The matrix $X$ can be seen as a set of $q$ points in $p$ dimensions. Let us first prove the following result, than your question will follow directly with a union bound: (by the way, I'm going to assume that your matrix $G$ is normalized)

Theorem
  Let $x \in \mathbb{R}^p$ and assume that the entries of the matrix $\tilde{G} \in \mathbb{R}^{s \times p}$ are drawn at random from a Gaussian distribution. Let $G = \frac{1}{\sqrt{s}}\tilde{G}$. Then $$ \mathbb{P}\left( |\|Gx\|_2^2 - \|x\|_2^2| \leq \varepsilon \|x\|_2^2 \right) \geq 1-2e^{-(\varepsilon^2-\varepsilon^3)s/4} $$

The proof uses a small lemma about the $\chi^2$ distribution which can be proved via Markov's inequality, after applying an exponential. 

Proof
  First of all, remember that $\mathbb{E}[\|Gx\|_2^2] = \|x\|_2^2$.
  It is also worth mentioning that the individual components of the image vector $(Gx)_j/\|x\|_2$ for $1 \leq j \leq s$ are independent Normal variable with variance $1/\sqrt{s}$. As a consequence $\|Gx\|_2^2/\|x\|_2^2$ behaves as a $\chi^2/s$ random variable with $s$ degrees of freedom. 
  Thus it follows, using classical results on the $\chi^2$ distribution, that $$ \mathbb{P}\left(\|Gx\|_2^2 \geq (1+\varepsilon) \|x\|_2^2 \right) = \mathbb{P}(\sum_{j=1}^s \frac{(Gx)_j}{\|x\|_2} \geq 1 + \varepsilon) = \mathbb{P}(\frac{1}{s}\chi^2 \geq 1 + \varepsilon) = \mathbb{P}(\chi^2 \geq (1+\varepsilon)s) \leq e^{-(\varepsilon^2-\varepsilon^3)s/4}. $$
  Similarly, the following bounds hold
  $$ \mathbb{P}\left(\|Gx\|_2^2 \leq (1-\varepsilon) \|x\|_2^2 \right) =  \mathbb{P}(\chi^2 \leq (1-\varepsilon)s) \leq e^{-(\varepsilon^2-\varepsilon^3)s/4}. $$
  Combining both bounds together yields the expected result. 

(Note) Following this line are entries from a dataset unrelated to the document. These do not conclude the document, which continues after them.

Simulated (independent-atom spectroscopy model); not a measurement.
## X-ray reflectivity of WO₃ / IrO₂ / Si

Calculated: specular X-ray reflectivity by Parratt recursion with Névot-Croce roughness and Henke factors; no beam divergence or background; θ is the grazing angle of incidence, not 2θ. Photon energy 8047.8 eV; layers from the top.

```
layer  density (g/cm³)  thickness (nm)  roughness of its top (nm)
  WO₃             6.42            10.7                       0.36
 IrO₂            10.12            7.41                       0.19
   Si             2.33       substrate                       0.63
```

The result you asked for can be obtained by considering the norm $\|X\|_2^2 = \sum_{j = 1}^s\|x_j\|_2^2$ and using a union bound, playing with the constants
EDIT: adding some information relative to the estimations with the $\chi^2$ random variables. 
Let $x_1,\cdots,x_s$ be independent random Gaussian variables. 
$P=\mathbb{P}(\chi_s^2\geq (1+\varepsilon)s)  = \mathbb{P}(\sum_{i=1}^sx_i^2 \geq (1+\varepsilon)s) = \mathbb{P}(\operatorname{exp}\left(\lambda \sum_{i=1}^sx_i^2\right) \geq \operatorname{exp}\left(\lambda (1+\varepsilon)s \right))$. 
From here, we have Markov's inequality which yields $$P\leq \frac{\mathbb{E}\left(\operatorname{exp}\left(\lambda \sum_{i=1}^sx_i^2\right)\right)}{ \operatorname{exp}\left(\lambda (1+\varepsilon)s \right)} = \frac{\left(\mathbb{E}\left(\operatorname{exp}\left(\lambda x_i^2\right)\right)\right)^s}{ \operatorname{exp}\left(\lambda (1+\varepsilon)s \right)} = \frac{\left(\frac{1}{1-2\lambda}\right)^{k/2}}{\operatorname{exp}\left(\lambda (1+\varepsilon)s \right)}.$$ 
This expression is true for all $\lambda$, and in particular for $\lambda = \varepsilon/(2(1+\varepsilon))$, which achieves the minimum. We then only use the fact that $1+\varepsilon \leq \operatorname{exp}(\varepsilon-(\varepsilon^2-\varepsilon^3)/2)$. The other bound is obtained in a similar way. 
A: In general, you can apply a Gaussian concentration inequality for Lipschitz functions, see for example Proposition 4 below
https://terrytao.wordpress.com/2009/06/09/talagrands-concentration-inequality/
For special norms, you can obtain better results if you take advantage of the geometry of the corresponding norm.